At Mount Vernon, the numbers of enslaved males and females in the summer of 1799 were fairly equal. A series of lists made by George Washington in the summer before his death indicates that roughly two-thirds of the plantation's enslaved adults were married.1 These marriages were acknowledged by both the enslaved community and the Washingtons. However, they were not recognized or protected by the legal system, because enslaved people were considered property and not persons in the eyes of the law.

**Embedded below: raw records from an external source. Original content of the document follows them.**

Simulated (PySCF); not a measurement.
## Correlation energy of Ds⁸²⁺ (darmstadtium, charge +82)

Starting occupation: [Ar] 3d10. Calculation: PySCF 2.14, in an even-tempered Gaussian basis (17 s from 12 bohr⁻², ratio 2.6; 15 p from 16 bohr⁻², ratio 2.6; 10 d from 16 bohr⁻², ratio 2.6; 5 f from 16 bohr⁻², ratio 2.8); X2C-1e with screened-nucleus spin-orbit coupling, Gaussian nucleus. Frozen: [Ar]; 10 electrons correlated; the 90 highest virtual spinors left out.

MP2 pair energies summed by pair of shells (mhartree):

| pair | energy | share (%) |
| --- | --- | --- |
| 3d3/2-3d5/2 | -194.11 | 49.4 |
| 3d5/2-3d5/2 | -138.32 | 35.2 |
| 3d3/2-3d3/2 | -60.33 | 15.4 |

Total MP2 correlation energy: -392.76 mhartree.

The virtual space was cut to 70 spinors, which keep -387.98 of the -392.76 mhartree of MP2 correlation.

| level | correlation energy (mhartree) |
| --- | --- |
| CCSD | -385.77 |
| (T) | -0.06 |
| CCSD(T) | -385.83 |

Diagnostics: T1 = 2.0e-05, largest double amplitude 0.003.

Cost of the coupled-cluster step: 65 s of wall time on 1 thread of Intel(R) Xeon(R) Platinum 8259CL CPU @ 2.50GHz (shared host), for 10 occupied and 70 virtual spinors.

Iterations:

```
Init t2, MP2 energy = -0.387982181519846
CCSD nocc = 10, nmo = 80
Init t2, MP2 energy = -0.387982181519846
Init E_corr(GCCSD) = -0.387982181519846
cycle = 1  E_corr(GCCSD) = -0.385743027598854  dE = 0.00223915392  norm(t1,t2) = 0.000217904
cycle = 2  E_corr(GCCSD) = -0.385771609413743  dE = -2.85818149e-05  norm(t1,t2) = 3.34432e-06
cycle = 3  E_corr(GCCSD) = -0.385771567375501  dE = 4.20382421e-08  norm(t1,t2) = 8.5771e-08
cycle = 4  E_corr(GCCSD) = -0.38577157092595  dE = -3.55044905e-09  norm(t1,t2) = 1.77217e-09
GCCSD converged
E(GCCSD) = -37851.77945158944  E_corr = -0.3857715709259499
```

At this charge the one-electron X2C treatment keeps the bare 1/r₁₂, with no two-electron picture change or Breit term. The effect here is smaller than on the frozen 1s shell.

For those enslaved at Mount Vernon, marriage represented the opportunity to exercise choice in a life that afforded little, if any, personal control over basic life issues including occupation, housing, clothing, and freedom of movement. However, even this decision had limitations. When one member of a couple lived at a plantation other than Mount Vernon, the pair planning to marry first needed permission from George Washington, as long-distance marriages necessitated a certain amount of traveling back and forth between the two plantations. Getting the permission of a master would have been in keeping with a 1785 Virginia law that stated that enslaved people could not travel away from home without a pass or letter of authorization from a master, employer, or overseer.2

The distance was a significant stress factor in marriages. Of the 96 married enslaved people working on Washington's five farms in 1799, only 36 lived in the same household as their spouse and children. Another 38 had spouses living on one of Washington's other farms, dictated by work assignments.

These marriages produced a large number of children. At least 293 babies were born to enslaved women at Mount Vernon between 1750 and 1799. In 1799, on the four outlying farms, the average age of the enslaved workers was 20.94 years. Only 8.68% of the people were sixty years old or more, while 58.45% were under the age of nineteen. 34.70% of those enslaved were younger than nine.3

There were also enslaved people of mixed race on the estate. There is evidence that a number of these people were the result of relationships between enslaved women and hired and indentured men. Mount Vernon was similar in this regard to Virginia as a whole. Around the time of the American Revolution, roughly 5% of people enslaved in Virginia were of a mixed background.4

 

Mary V. Thompson
Research Historian
George Washington's Mount Vernon

 

Notes:
1. For the list of enslaved people at Mount Vernon in 1799, see "Negroes Belonging to George Washington in his own right and by Marriage," [June 1799] and "A List of Negroes Hired From Mrs. French, 15 July 1799" (hereafter referred to as the 1799 Slave List), in George Washington, The Writings of George Washington, Vol. 37, ed. John C. Fitzpatrick (Washington, DC: United States Government Printing Office, 1944), 256-268, 308-9.

2. Virginia, The Statutes at Large: Being a Collection of All the Laws of Virginia, from the First Session of the Legislature, in the Year 1619, Vol. 13, ed. William Waller Hening (Richmond, VA, 1823), 182; see also a similar law of October 1784 in Virginia, Statutes at Large, Vol. 6, 109.

3. Figures derived from the 1799 Slave List.

4. Philip D. Morgan and Michael L. Nicholls, "Slave Flight: Mount Vernon, Virginia, and the Wider Atlantic World," in George Washington's South, eds. Tamara Harvey and Greg O'Brien (Gainesville, FL: University Press of Florida, 2004), 212.